The study found that even when focusing solely on direct life-cycle emissions, plastics maintain their advantage in nine out of 14 applications.
Factors such as lower energy intensity during production and the weight efficiency of plastics contribute to their reduced environmental footprint compared to alternatives like glass or metal.
Plastics demonstrate superiority in upstream processes, including production and transport, in ten out of 16 applications. This advantage stems from their lower energy intensity and lighter weight, highlighting the efficiency of plastic materials in mitigating emissions, according to the study.
“These results demonstrate that care must be taken when formulating policies or interventions to reduce plastic use so that we do not inadvertently drive a shift to non-plastic alternatives with higher GHG emissions,” note the researchers.
“For most plastic products, increasing the efficiency of plastic use, extending its lifetime, boosting recycling rates, and improving waste collection would be more effective in reducing emissions.”
Food packaging suitability
The authors say plastic packaging plays a crucial role in preserving food quality across a wide range of categories, helping to prevent food spoilage and the GHG emissions it causes. This essential function highlights the unmeasured environmental benefits of plastic packaging when compared to alternative materials.
“There are few alternatives to plastics in food packaging across a broad range of applications. This is primarily due to higher levels of food spoilage when using non-plastic alternatives. An evaluation of 20 common food categories reveals that plastic packaging is used in more than 90% of products sold in six categories (breakfast cereal, yogurt, cheese, still bottled water, and fresh and frozen meat),” reads the study.

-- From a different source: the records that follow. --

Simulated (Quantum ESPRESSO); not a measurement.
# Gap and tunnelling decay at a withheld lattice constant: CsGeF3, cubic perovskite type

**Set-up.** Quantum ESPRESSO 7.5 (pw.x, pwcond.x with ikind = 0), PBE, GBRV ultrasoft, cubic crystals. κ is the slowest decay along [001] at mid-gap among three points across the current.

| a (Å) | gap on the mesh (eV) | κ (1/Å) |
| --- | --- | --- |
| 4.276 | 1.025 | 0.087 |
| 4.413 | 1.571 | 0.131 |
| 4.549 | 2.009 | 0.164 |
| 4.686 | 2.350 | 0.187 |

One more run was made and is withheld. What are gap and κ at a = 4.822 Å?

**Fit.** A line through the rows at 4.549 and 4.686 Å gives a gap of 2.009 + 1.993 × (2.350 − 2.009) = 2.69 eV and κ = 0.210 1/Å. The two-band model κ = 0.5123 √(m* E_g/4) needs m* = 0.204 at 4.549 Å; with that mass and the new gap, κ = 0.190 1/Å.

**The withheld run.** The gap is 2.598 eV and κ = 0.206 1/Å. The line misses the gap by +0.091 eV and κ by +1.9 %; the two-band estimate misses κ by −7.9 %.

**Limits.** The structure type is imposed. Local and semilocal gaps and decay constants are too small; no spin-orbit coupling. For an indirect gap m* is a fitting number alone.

“In another eight categories (milk, edible oil, chocolate, nut/seed mix, sweet biscuit, packaged bread, juice and rice), plastics are present in the packaging of more than 50% of products sold. The remaining six categories (ice cream, carbonated soft drink, pasta, jam and preserve, soup and pickled products) use plastics in less than 50% of the products sold, as plastics have viable alternatives in use.”
“The role of plastic packaging in keeping food from spoiling translates into a significant but often unquantified GHG benefit relative to alternatives,” the study underscores.
Life cycle assessments
The study, “Replacing Plastics with Alternatives Is Worse for Greenhouse Gas Emissions in Most Cases,” was published in the Environmental Science & Technology journal.
“Our research highlights the importance of using the life cycle assessment tool to better understand how plastics and their alternatives can affect the environment, but I would also like to stress the importance of not overlooking the impact of plastics on marine ecosystems and potential impacts on human and ecological health,” Dr. Meng states.
“We need to consider all of these impacts when choosing which materials to use in products to ensure we are using the right materials for the right purpose and to help us develop a sustainable plastics sector.”
At Interpack 2023, Paul Foulkes-Arellano, circularity educator at Circuthon and non-executive director of Sparxell, told Packaging Insights we are living in a “post-LCA world.”
Life cycle assessments often point to plastics having a far lower emissions rate than alternatives, regardless of recyclability or recycling rates. Foulkes-Arellano, however, says: “An LCA is a snapshot in time — it’s literally looking at one metric, whereas the metrics are four-dimensional if you add time.”
Additionally, a report published last August by Eunomia Research and Consulting demonstrated how LCA designs and methodologies typically produce biased and suboptimal results.